Alberta’s employment system has a single point of service for employment related matters. While you administer your benefits through Service Canada, you deal with job finding, learning information and careers advice through the Labour Market Information Centre (so no distinction between an employment service e.g. Jobcentre Plus and a careers service e.g. Next Step).

The Centre’s have a light and airy feel with a strong professional attitude in evidence. Clients have access to books, computers, the excellent products of ALIS phones and floor walking careers advisers. They also have the opportunity to book in for one-to-one career counselling and to connect to workshop programmes. The Centre’s also play a role in administrating access to training and development funds and it was clear from some of the staff that I talked to that this can be a challenging role as it requires you to strike the appropriate balance between policing the system, motivating people to move on and advocating for them to get the opportunities that they feel they need.

All in all it comes across as a pretty comprehensive service staffed by some really nice and helpful people. The staff talked about how the focus of the service was to help people into work and to move people off of dependence on the state as quickly as possible. They were optimistic about the possibility of finding people work, although clearly needed to recognise that each individual has different levels of barriers. This meant that sometimes there was a reported tension between the individuals desire for funded training and the service’s desire to move them back into the labour market as rapidly as possible. This was presented in terms of being compromised, but rather as a necessary part of the process of career building that the service is helping individuals with. In other words learning that you can’t always get what you want, but that you might just get what you need is part of life and career.

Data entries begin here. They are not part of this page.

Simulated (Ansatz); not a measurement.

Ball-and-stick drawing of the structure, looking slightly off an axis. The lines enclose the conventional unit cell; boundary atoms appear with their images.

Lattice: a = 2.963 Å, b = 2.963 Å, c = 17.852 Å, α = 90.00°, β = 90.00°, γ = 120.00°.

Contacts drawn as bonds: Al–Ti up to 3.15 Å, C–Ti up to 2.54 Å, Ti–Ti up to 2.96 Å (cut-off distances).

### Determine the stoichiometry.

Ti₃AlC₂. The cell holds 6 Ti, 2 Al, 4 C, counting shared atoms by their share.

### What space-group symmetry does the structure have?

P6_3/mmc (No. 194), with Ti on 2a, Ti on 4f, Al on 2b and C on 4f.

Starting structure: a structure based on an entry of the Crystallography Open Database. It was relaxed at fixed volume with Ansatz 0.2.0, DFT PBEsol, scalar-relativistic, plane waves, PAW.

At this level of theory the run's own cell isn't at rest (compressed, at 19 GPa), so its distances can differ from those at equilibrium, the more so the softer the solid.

Staff talked about the context of employment in Alberta as being a fairly dynamic one. Some mentioned that the environment has changed and it has become apparent that there might not be work for some heavily barriered individuals. However, they are still operating in a fairly buoyant economy with an expanding labour market. One member of staff talked about how during the height of the boom employers had been coming to them and complaining that economic expansion was being held back by both skills and labour shortages. That kind of environment is clearly a very satisfying one in which to run an employment service.

Overall I was impressed by the way in which the Centre’s created an environment in which clients could seriously pursue their job seeking and career building in a supported way. They seemed to have got a nice balance between self-directed and supported career exploration and to have successfully created a culture within which client could optimistically pursue their careers.